Often Pittsburgh's unreliable late-night taxi service led to long layovers at the next-door pizza shop, known as Ron's Pizza Palace, which was somewhat less palatial than the name would have you believe. "Ron's Pizza Fallout Shelter" would be more accurate -- more pejorative, too, but not by an unfair margin.

That place is gone now, and the world will little note nor long remember the pizza that was made there, but I have an affection for the place, regardless. Yet I have far greater affection for fried foods -- fish and chips, English pasties, stuffed pot pies, oysters, shrimp, anything else you can jam into an industrial deep fryer.

If you share this affection, and I can't think of many who don't, I urge you to visit The Pub Chip Shop. There is nothing like it in Pittsburgh.

As Munch colleague Dan Gigler has noted in his own reporting on the place, The Pub Chip Shop is the vision of Piper's owner Drew Topping, who bought the pizza palace building years back and has been working toward an "authentic United Kingdom-style fish-and-chips shop" inspired by a 2009 trip to Scotland. It took years to get it done, but it was done right: exposed brick walls, handsome dark-wood wainscoting, and a brassy old National-brand cash register, for an antique touch. The place will do mostly a take-out business, but there is seating for 15 at butcher-block-style countertops, and it's zoned for outdoor seating, so that could be a possibility come summer.

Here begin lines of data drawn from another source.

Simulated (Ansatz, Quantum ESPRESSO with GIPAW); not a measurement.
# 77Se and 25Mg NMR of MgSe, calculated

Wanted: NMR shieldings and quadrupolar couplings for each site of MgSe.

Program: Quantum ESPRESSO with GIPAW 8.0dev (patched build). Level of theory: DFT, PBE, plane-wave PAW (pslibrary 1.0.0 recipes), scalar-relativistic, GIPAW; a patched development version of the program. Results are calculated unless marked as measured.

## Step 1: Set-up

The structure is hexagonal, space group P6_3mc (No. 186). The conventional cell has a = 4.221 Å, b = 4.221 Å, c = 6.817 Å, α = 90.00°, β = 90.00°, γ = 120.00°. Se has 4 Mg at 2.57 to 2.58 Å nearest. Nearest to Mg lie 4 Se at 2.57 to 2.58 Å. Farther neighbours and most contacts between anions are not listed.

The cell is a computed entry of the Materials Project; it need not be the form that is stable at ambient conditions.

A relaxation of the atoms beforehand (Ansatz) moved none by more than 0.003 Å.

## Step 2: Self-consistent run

But summer is a long way off, and nothing says winter like pot pies. The Pub Chip Shop sells eight of them, plus daily specials: Steak and ale ($7) is my current favorite, a mix of chopped steak and mushrooms in an aromatic beer-and-beef stock, encased in a sturdy fried pie about the size of your fist. A mushroom risotto pie was on special this week, an earthy, porridge-like mix of rice and mushrooms in the same crust.

Also on the menu are baps (British sandwiches) and pasties, which resemble pint-sized calzones, stuffed with meat, cheeses and vegetables. The salmon pasty ($7, salmon, potatoes, onions, Welsh cheddar) might be the best of the bunch, if the least traditional of them. And the fried fish is, of course, the specialty of the house -- Munch has sampled both the standard beer-battered haddock ($8) and the breaded perch tacos ($5 apiece).

Put any of those pies, pastries or fish plates beside some fries ($2 as a side dish), or some Welsh cheddar mac and cheese ($4), and you have yourself a meal that is substantially more elegant that what you might expect from a fish-and-chip fry shop.

With so much ground to cover on the menu, I never made it to desserts: apple pie, deep-fried Mars bars, plus some fried seasonal foods. And we're not talking about seasonal fruits and vegetables; we're talking about a deep-fried Cadbury egg.

I don't stay out until 2 a.m. as much as I used to. But I know the South Side's taxi availability is as reliably unreliable as ever, and I imagine that a new generation of Carson Street carousers will soon find itself happily loitering at the Pub Chip Shop instead of Ron's on Sunday mornings, waiting for the taxi that will never come.

The Pub Chip Shop is at 1830 East Carson St., South Side; www.thepubchipshop.com or 412-381-2447. Open seven days, starting at 11 a.m.